I am a 16 y ear old girl who is tall, slender, has long black hair and is very light in complexion. Yes, this is probably what makes people treat me differently. Most people in my community are dark skinned so I pretty much stand out from the crowd. When I enrolled at my high school in 2014, the schooling experience was a bit different from what I had been used to. There was one day when we were at assembly (where we go to pray in the morning) and we were praying. When I was done with the prayer and opened my eyes, everyone was staring at me. It was freaky because I had never had so many people stare at me because of my skin colour.

Years passed and my schoolmates got used to me. I could finally have friends that looked passed my complexion and accepted me for who I was. I was at my happiest at school. However, things didn’t really change in my community. There were a few people who had gotten used to me, but the majority hadn’t.

One day I was walking home from school and I passed a group of guys who whistled and called me a ‘yellow bone ‘. Now, I have two problems with this light skin craze:
1. It makes other people who are dark skinned seem like they are not beautiful and the y are discriminated against unfairly and
2. When people are so obsessed with your light skin colour , they end up not looking at the other qualities you might have for example your mental or physical capabilities that define you.

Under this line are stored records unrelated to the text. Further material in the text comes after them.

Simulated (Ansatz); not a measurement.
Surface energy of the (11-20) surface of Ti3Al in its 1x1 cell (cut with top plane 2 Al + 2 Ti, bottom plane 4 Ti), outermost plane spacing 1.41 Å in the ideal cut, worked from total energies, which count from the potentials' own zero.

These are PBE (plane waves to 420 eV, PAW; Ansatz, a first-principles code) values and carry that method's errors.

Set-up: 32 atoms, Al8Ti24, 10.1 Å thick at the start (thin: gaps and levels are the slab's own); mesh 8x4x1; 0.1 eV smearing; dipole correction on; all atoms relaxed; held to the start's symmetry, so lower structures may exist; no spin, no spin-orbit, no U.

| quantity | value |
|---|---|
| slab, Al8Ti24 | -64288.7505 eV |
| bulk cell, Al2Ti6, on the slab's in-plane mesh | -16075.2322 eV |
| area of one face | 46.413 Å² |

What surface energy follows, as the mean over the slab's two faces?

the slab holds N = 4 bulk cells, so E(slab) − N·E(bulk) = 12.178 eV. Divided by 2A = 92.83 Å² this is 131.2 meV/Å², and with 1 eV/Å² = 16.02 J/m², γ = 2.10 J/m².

School is the only place where I feel like I belong. Outside of school, I feel like a foreigner who has no idea how to return back home. I just wish everyone in my community could treat me like other people. I spend so much time trying to “fit in” that I end up losing myself. People should have the freedom to live their lives in any way they want and not worry about what other people might think of them. Skin colour does not determine ones’ personality or their I.Q. All skins are beautiful and there is no colour superior to others.